MAUPASSANT
1850–1893
Monsieur de Maupassant … possesses the three essential qualities of the French writer: clarity, clarity and clarity. He exhibits the spirit of balance and order that is the mark of our race.
Anatole France, in La vie littéraire (1888)
Maupassant was the French writer who almost single-handedly made the short story an art form. A famous hedonist and sportsman, he shocked many with his “immoral” literature. His work recognized the appeal of sensuality and human nature’s ambivalence toward it. It is this sensitivity, combined with prose of exquisite clarity, that makes him a writer of greatness.
In 1880 Émile Zola decided to publish a collection of stories inspired by the recent Franco-Prussian War. Maupassant’s contribution, “Boule de Suif,” was a masterpiece in miniature that ensured its author overnight success. It was typical of his style and originality, a tale of how a prostitute is exploited and betrayed by the hypocritical middle class in wartime. Many regarded such writing as little more than padding for newspaper columns, but Maupassant went on to develop the short story as a distinctive genre that was taken up by a series of later writers from James Joyce to Ernest Hemingway, and from Anton Chekhov to Somerset Maugham.
Born of impoverished Norman nobility, Maupassant gave up his unrewarding post in the civil service to embrace life as a writer. His genius was to reveal, in simple narrative, fundamental human truths with a skill that rivaled—and sometimes even surpassed—that of the finest novelists. The concision, elegance and humanity of the 300-plus short stories he produced over the ensuing decade demonstrate his mastery of the form.

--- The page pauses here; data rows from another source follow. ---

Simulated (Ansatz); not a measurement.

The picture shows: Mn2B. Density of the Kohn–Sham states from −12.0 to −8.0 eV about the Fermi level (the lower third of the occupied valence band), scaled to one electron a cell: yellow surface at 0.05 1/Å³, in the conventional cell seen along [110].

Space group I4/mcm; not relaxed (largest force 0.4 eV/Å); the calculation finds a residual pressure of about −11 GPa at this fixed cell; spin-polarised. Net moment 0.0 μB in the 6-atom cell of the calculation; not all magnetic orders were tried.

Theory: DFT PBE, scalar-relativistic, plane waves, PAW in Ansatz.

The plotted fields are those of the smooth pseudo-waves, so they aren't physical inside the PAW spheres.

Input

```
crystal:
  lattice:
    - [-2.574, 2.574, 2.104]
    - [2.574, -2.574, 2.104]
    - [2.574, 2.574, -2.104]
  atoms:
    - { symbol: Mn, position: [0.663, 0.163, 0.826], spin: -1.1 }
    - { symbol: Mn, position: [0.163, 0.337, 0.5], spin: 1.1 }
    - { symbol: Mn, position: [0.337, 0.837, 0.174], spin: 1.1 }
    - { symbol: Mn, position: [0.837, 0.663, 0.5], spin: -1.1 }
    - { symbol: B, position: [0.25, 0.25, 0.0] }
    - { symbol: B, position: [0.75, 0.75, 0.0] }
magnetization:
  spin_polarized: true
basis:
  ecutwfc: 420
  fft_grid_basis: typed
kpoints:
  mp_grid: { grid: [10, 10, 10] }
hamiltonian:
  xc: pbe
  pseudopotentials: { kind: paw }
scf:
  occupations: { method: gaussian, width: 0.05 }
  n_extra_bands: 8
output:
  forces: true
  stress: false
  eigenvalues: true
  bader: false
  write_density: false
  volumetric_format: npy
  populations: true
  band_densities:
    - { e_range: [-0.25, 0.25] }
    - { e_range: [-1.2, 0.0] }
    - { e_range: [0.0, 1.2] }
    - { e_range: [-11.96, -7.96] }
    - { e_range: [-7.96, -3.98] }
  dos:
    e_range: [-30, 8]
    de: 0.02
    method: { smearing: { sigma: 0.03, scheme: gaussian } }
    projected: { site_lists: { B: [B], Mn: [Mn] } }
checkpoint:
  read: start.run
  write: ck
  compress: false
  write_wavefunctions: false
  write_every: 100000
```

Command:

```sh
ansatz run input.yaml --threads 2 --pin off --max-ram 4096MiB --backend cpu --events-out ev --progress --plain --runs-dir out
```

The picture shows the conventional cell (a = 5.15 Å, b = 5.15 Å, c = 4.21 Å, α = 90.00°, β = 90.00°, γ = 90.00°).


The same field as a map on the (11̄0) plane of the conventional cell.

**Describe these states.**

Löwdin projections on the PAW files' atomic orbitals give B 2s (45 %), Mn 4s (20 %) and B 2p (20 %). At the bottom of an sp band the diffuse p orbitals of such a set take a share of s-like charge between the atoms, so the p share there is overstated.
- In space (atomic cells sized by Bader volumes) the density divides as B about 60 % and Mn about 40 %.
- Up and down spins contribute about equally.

Maupassant sought to present not “a banal, photographic view of life … but a vision more complete, more gripping, more searching than reality itself.” In this, he owed much to the tutelage of the great novelist Gustave Flaubert (1821–80). Flaubert, a friend of Maupassant’s mother, took the young man under his wing when he returned to Paris after serving in the Franco-Prussian War of 1870–1.
Flaubert introduced him to the leading writers of the day, saying, “He’s my disciple and I love him like a son.” In turn Flaubert was a surrogate father (some murmured a real one) to Maupassant, whose own parents had separated when he was eleven and whose father was always a remote figure. Maupassant’s style was honed under Flaubert to such an extent that the Russian master Tolstoy was moved to praise his searing insight and his disciplined, beautiful prose as the marks of genius.
At the same time Tolstoy deplored Maupassant’s immorality. He was perverse and witty: one story told of a hungry gentleman in a stranded train on a very hot day who finally availed himself of the milk of a breast-feeding peasant. Another tells of a respectable upper-class lady who, looking out of her window, is mistaken for a call-girl by a good-looking young blade and afterward seeks forgiveness by buying her husband a present with the proceeds. His work was often set in brothels or boudoirs; yet he was equally fascinated by war, by the shrewd peasants of his native Normandy, by finance and journalism, and by the strange twists of fate. The writer’s fascination with sex (one critic described him as a “complete erotomaniac”) reflected a phenomenal promiscuity in life. Indeed, his boating trips with hedonistic Parisian girls inspired his short story “Mouche,” and his literary success financed the maintenance of several mistresses. Maupassant’s best-selling novel Bel-Ami (1885) is a masterpiece, probably the best account ever written of that very modern world where journalism and politics meet, and the author went on to name his yacht after it.
Maupassant believed that the artist’s duty was not to be a moral arbiter but to present society with its own reflection and leave people to draw their own conclusions. He declared, “for a writer there can be no halfway house: he must either tell what he believes to be the truth, or tell lies.” The resulting incisiveness of his writing highlights the contrast between appearance and reality, illustrating how vanity and pride lead to self-deception and falsehood. Maupassant wrote of betrayal and seduction; of fortune favoring the ruthless and the selfish; of societies based on collective hypocrisy; and of madness. He did not shy away from the deep ambiguities hidden within ourselves, while his writing has the power to dispel society’s myths.
Maupassant himself was living proof of such ambiguities. On the one hand, he was a man of action, a passionate oarsman who could comfortably row fifty miles in a day and once saved the English poet Swinburne from drowning. His military service and his love of the sea influenced many of the narratives and settings of his work. On the other hand, he was prone to anxiety and morbid thoughts and was increasingly gripped by the depression from which his mother had also suffered.
In his early twenties Maupassant discovered he had syphilis but refused to have it treated. Mentally he became increasingly unstable, as his frantic existence accelerated his physical deterioration. In 1892, a year after his brother (also suffering from syphilis) died insane, Maupassant attempted suicide. He was committed to a nursing home, where he died less than a year later—at just age forty-three. In just over a decade as a writer, Maupassant produced some 300 short stories, six novels, three travel books and a volume of verse. His frenetic life and work matched each other. Yet while his life was short, his stories live forever.